Feeling renewed after visiting Grand Canyon, Death Valley
If you walk along the rim of the Grand Canyon, all sorts of emotions pop up.
Awe. Happiness at seeing something so vast and beautiful. Gratefulness for the opportunity.
If you stand in the silent emptiness of Death Valley, those same feelings will repeat themselves.
“Going to a national park restores your faith in our country,” Leslie said one day during our back-to-back RV visits to two of America’s most amazing places in early March.
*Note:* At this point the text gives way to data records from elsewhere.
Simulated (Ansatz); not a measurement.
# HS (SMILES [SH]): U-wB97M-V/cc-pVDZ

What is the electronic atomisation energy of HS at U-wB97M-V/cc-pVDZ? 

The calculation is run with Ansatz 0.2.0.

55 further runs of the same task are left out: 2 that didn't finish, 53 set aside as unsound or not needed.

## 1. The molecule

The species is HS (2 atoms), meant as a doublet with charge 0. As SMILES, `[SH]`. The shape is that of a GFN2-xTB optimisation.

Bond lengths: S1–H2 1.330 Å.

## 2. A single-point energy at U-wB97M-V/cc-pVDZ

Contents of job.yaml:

We sometimes get stuck in a doom-scrolling hole, worrying about all the political discord in our country. In places like the Grand Canyon and Death Valley, those worries disappear, replaced by deep appreciation.
Grand Canyon
Our recent visit started with a bang. A friend had given us two spots on a Grand Canyon Airlines fly-over of the mile-deep expanse, and we were excited to see it from the air for the first time.
Taking off from the airport in Tusayan, Ariz., we suddenly realized we were on a deadly roller coaster. Storm winds whipped the small prop plane, and as we crossed over the south rim, things got real. Turbulence was extreme, we dipped, swooped and bounced our way above the dramatic drop for the next 40 minutes.
After we had safely landed in the stormy weather, the shaken pilot let out a sigh. “I’m really sorry about that,” he said. “We never should have gone up today.”
Now you tell us.
Happy to be alive (if a little queasy), we spent the rest of our two stormy days walking along the snow-covered rim of the canyon. If anything, the wintry days gave the Grand Canyon a moody quality, with deep cloudy blues to go along with its ochre cliffs, the brown Colorado River meandering below.
We capped our visit with a stop at the venerable El Tovar Hotel lounge, where we celebrated our continuing Going Mobile adventures with a toast. John raised his “Kentucky Mule” (Maker’s Mark, ginger beer, lime) while Leslie sipped a NA beer as we rehashed previous visits.
Staying at the Grand Canyon is fantastic anytime, but shoulder season is special. Yes, you’ll see some crowds and hear plenty of accents from around the world as you gawk at its beauty, but most of those visitors are there for the day and leave in the afternoon. We had a full-hookup at Grand Canyon Trailer Village, and stayed comfortable during the 20-degree nights.
Death Valley
Six hours away and 50 degrees warmer, we pulled into Delight’s Hot Springs Resort in Tecopa, Calif., just south of Death Valley. After our long drive and the cold days at the Grand Canyon, soaking in warm waters felt particularly invigorating.
The next day, we drove to the warmest, lowest and driest national park in America without a reservation, hoping to snag camping spots along the way. Our road karma proved to be excellent during this two-day visit to Death Valley.
We picked up a late cancellation for a full-hookup at Furnace Creek, one of the few national park campgrounds that has powered sites. A day later, we snagged another full hookup at Stovepipe Wells, a vendor-operated campground in the middle of the park that even has a pool.
Daytime temps were a glorious 80 degrees, and we ditched our cold-weather gear for shorts, exploring Death Valley by bike and on foot. We had a memorable ride out of Furnace Creek on the quiet national park roads and a scenic hike through Mesquite Flat Sand Dunes.
But the best thing about RV camping in Death Valley -- and the Grand Canyon -- is the ability to simply hang out, letting their majesty wash over you.
We drove away, heading north toward home, full of hope and thankful for the experiences.